Thursday, August 23, 2012

Book Review: The Cat's Table by Michael Ondaatje (adventure)




Published by McClelland & Stewart

What attracted me to this book?  
I read The Cat's Table by Michael Ondaatje while I was writing a nineteen year old who goes on a life-changing journey. I read The Cat's Table because I wanted to see how a master handles some of the same elements I was exploring.

What I found...
As I began to read, I was surprised at loud the author's voice was. Show don't tell, I kept thinking. Then when the narrator finally takes over, he truly takes over and no one else is heard. 
Why?
I wondered if the author had worried that the adult voices would overwhelm the boy's voice. Or is it because the author wants the reader to test out what it is like to see everything, experience everything from a distance? The boy's view point is skillfully conveyed. And throughout the book, despite or perhaps because the adult characters are so jarring, I sought out the narrator's voice--like a calming port in the storm.

Quotes that charmed me...
'[T]hree of us were smoking twigs broken off from a cane chair that we lit and sucked at... Cassius was eager that we should try to smoke the whole chair before the end of our journey.' (p. 19)
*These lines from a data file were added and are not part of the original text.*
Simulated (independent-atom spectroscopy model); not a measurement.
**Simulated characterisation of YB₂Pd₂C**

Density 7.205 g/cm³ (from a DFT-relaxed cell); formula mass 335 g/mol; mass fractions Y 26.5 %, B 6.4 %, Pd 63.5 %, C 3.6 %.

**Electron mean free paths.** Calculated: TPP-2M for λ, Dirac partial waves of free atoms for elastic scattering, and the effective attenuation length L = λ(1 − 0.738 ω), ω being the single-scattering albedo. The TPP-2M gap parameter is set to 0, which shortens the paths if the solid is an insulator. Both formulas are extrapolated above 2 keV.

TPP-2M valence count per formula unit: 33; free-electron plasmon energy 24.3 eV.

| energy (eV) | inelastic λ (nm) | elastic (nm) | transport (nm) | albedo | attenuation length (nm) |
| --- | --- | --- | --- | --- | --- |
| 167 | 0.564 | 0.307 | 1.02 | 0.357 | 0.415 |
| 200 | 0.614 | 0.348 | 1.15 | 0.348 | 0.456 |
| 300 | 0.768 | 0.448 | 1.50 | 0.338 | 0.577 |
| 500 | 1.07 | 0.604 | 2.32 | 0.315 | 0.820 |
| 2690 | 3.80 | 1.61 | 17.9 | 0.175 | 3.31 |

'There is a story always ahead of you.' (p. 181)

'[H]e was saying the line with a syrup of scorn all over it.' (p. 195)

Questions...
Did page 93 prompt you to laugh?

The narrator wonders:  'Had she become the adult she was because of what had happened on that journey?' The voyage was only 21 days long and yet it had a profound and lasting effect on the characters' lives.

What short period of time had a profound effect on your life? Wedding? Pregnancy? Trip? University? Or...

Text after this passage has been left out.